Thinking about regrets and what you’d change if you had the chance always reminds me of Sliding Doors. Man, John Hannah was a fox. I have such a thing for that guy. He was on Agents of Shield this year and he totally holds up.
Anyway, where was I? Oh yeah. Regrets. Everyone has those things we sometimes wish we’d done differently. Where we wish for the road less traveled or look back and think what if. For example, I’m amazing at coming up with snappy and cutting comebacks about 6 days after someone insults me.

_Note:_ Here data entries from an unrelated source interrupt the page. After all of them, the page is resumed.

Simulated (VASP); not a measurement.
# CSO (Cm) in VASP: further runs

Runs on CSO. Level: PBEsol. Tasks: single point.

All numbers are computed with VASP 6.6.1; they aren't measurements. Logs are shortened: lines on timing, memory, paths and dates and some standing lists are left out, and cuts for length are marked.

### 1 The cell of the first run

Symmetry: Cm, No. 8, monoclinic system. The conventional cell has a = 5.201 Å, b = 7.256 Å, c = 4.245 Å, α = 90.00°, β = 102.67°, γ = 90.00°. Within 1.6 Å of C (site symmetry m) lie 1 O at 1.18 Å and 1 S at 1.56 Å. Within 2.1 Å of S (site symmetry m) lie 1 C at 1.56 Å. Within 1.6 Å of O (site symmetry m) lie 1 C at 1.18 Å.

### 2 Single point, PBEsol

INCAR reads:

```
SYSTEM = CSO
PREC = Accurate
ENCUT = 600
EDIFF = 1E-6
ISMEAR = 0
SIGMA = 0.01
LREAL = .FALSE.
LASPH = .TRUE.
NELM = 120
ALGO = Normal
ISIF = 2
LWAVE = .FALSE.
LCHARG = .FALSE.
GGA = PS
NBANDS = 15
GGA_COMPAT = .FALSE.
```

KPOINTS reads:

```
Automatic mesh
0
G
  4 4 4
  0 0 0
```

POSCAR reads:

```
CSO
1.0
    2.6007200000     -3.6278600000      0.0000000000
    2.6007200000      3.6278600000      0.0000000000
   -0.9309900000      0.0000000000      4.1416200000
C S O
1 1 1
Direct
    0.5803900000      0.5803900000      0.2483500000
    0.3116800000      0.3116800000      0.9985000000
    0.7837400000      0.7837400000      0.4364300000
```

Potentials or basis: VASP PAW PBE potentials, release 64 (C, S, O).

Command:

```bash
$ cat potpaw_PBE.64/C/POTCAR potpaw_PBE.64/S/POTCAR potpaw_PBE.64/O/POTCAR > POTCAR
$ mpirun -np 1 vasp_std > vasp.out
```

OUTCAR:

Time was I had a lot of regrets in my life. I spent far too much time regretful over every tiny decision I made even though some of them were tiny. I regretted what I wore and what I ate and what I did on a Saturday night. I didn’t just sweat the small things though. I regretted struggling at school because I chose the wrong subjects in my teens. I regretted my bad taste in men in my twenties. I regretted letting people go that weren’t worth my time in my thirties. One day, I had a slight panic attack about how much of my time I’d spent looking backwards and how much I as missing in the present. That’s right – I started to anxiously regret my regrets.
That particular bout of existential angst took me a number of years to work through. Once I did though, I realised that all these wrong turns were pretty vital in forming my character. The miserable decision of taking all science subjects instead of the humanities I loved taught me to listen to my instincts about what I’m good at. My disastrous choice in men in my twenties taught me how to recognize the right one when he came into my life. Despite the mistakes, I’ve ended up here – happy, fufilled, loved and most importantly, confident in my own skin. Every misstep helped create this life, so I wouldn’t dare change a thing. I’d probably be the worst time traveler ever.
Is there one thing you’d go back and change or do you also have no regrets? Confess in the comments or join the link up over at My Home Truths!
There’s a word for thinking about a comeback well after the conversation has finished – I’ve forgotten what it is tho, but it means it must be a pretty common habit for most of us…
A quick google tells me the French call it l’esprit de l’escalier – everything sounds prettier in French.
I’m much the same – sure we all make mistakes, but we learn from them! If we hadn’t made those mistakes we wouldn’t be who we are today.
Exactly! I think it’s important not to beat yourself up over these things.
I had a thing for John Hannah too – no regrets there! 🙂 I too was rather anxious when I was younger, but now I’m much more laid back – I only occasionally regret what I wore or said 😉
Yeah me too. I tear myself up about it less though too. Time was I’d be tortured by saying something stupid for weeks. Now I sort of shrug it off after a day. Progress!
This is a great post, I’m moving into my late(ish) 20’s now and a whole lot of regrets have started haunting me… But I suppose without making those (now regretful) decisions I may not be the person I am today. 🙂
It’s a hard thing to work through. I went through the same thing in my late twenties. Must be the time for stock taking and things before the big 3-0.
I love the way you look at your regrets…as learning opportunities for you to see the right things further down the line. Often really hard to do in the moment, always easier when you look back and reflect!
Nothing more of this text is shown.